I had a surprisingly nice evening.
Cycled up to the British Museum in the face of a bit of headwind for The Age of Stonehenge exhibition.
The recent Age of Nero exhibition had been a bit crap but this was excellent. Strong recommend.
The curation was superb. Yes a wall of axe heads can be moving and beautiful. The range of artefacts showed the extraordinary saltatory leaps in technical and cultural innovation in Europe, threaded round the development, domination and eventual desuetude of Stonehenge.
The whole was mysterious and beautiful. Exemplified by the extraordinary Nebra Sky Disk. No I didn’t take a picture. Go see it.
Detachable penises! Dead beaker folk!
Also lol aurochs were massive and scary. Stood another head or so above humans.
Then went to the Museum Tavern. I always forget that it’s surprisingly beautiful inside, with a wonderful bar.

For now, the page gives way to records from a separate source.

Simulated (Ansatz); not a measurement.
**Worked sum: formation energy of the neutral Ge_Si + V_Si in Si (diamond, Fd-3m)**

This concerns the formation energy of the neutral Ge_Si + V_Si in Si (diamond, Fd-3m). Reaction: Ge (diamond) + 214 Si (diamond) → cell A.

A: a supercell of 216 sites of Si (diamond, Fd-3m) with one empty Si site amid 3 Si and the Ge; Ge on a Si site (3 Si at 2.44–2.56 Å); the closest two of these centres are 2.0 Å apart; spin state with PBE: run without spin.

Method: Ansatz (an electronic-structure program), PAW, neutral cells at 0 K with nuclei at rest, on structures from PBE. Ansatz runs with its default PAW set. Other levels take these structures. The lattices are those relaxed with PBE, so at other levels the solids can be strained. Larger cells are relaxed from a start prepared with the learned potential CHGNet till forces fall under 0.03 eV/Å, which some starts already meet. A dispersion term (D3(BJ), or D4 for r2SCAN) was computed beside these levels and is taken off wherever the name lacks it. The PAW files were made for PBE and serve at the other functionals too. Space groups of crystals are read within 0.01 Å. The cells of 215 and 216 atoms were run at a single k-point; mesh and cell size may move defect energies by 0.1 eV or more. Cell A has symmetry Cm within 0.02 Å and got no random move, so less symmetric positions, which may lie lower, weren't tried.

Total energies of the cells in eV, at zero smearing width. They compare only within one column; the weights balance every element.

So home, on the back of a now glorious tailwind, to a very basic but a very nice chick pea soup that had been cooking in the oven for eight or so hours.
Now off to continue reading Anna Lowenhaupt Tsing’s really excellent The Mushroom at the End of the World.
Lowenhaupt Tsing’s use of the concepts of assemblages, time creation and contamination between humans, fauna and the environment contributed significantly to my enjoyment of the exhibition, which after all depicted people carving tools and history and gods and art out of the cosmos. The overlapping assemblages of stone, time, stars, bone and swirling mystic design, transforming to sun worship, bronze and gold should in ALT’s depiction not be seen as progression but a change in the assemblage of elements, and cadences, a new set of lithic, cosmic, and anthropological contaminations and influences.
So, yes, sorry for the bland post. Pepys this is not. But I had a surprisingly nice evening. And that is a thing to be celebrated.